But to be honest, it’s an embarrassing thing to have.
I hate literature analyses, so I’m gonna spare you the line-by-line breakdown, but essentially what this boils down to is:
“Our imaginations can never disappear even though they sometimes result in things which we consider embarrassing.”
That breakdown reads like shit, but you get the gist. However you wanna interpret it, it’s a generic “imagination is good” message.
While that’s fine in itself, and while it’s definitely what I got out of the show from the first ten episodes, I don’t think that’s all Chuu2 could have said here.
Chuu2 was going somewhere once
The end of episode 10, all of episode 11, and part of episode 12 gave a glimpse into a Chuu2 that few people were expecting KyoAni would have the balls to show us. Yes, Chuu2 turned the happy lights off and went into dark mode.
And I don’t mean “dark” in the sense of brooding characters who angst over every little thing they can while the camera spins around a dirty city, screaming “this is so fucking deep”.
No, I mean the show narrows its vision and starts to point toward a little thing called “the real world”.
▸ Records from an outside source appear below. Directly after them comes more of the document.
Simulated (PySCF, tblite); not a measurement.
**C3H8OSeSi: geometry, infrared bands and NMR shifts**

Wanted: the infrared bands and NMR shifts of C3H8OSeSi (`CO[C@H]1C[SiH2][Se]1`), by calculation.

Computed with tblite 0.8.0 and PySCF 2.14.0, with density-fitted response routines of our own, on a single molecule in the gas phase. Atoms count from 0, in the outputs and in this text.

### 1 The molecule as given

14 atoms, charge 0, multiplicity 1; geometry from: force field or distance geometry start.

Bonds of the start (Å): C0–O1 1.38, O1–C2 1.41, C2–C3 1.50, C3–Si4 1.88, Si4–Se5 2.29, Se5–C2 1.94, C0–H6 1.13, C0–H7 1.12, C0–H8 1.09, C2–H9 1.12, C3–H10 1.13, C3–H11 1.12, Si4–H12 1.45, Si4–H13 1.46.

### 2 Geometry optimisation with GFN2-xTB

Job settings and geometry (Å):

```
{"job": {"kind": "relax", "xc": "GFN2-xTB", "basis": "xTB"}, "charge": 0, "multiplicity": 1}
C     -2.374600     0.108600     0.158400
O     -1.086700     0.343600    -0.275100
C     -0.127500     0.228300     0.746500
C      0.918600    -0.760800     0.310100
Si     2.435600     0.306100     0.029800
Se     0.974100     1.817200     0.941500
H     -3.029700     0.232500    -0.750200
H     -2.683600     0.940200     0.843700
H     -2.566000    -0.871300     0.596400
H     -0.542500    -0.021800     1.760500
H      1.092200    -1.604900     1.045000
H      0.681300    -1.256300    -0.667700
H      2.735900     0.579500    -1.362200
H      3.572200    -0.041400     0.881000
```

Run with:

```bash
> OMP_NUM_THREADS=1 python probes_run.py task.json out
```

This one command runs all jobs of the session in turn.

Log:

In the real world, you have to grow up.
Now, I’m not saying that’s the show’s only message. To do so would be forgetting everything that happened up until this point, and I don’t feel those first ten episodes meant nothing. But for Chuu2 to not even address this aspect of the show in the ending of the series is an absurdly idiotic decision and one that calls into question just why they bothered to show us these scenes in the first place.
It’s the same as writing a research paper and then neglecting to include any mention of your results in the conclusion. Dumb, dumb, dumb.
Why this was a poor ending
Contrive me a plot
Bitching about plot holes in anime is like bitching that water is wet. But goddamn do I hate how wet it is.
Rikka moving into her grandparents’ house without letting anyone know is probably the biggest issue I had with this episode’s plot.
Why does Rikka have to move away? Her mother just moved into the apartment with her, and she has a support base of people at the school. Fuck, she has a boyfriend who was the primary factor behind her “recovery”. Leaving this all behind, Rikka moves in with her grandparents and prepares to attend another school, all without telling anyone.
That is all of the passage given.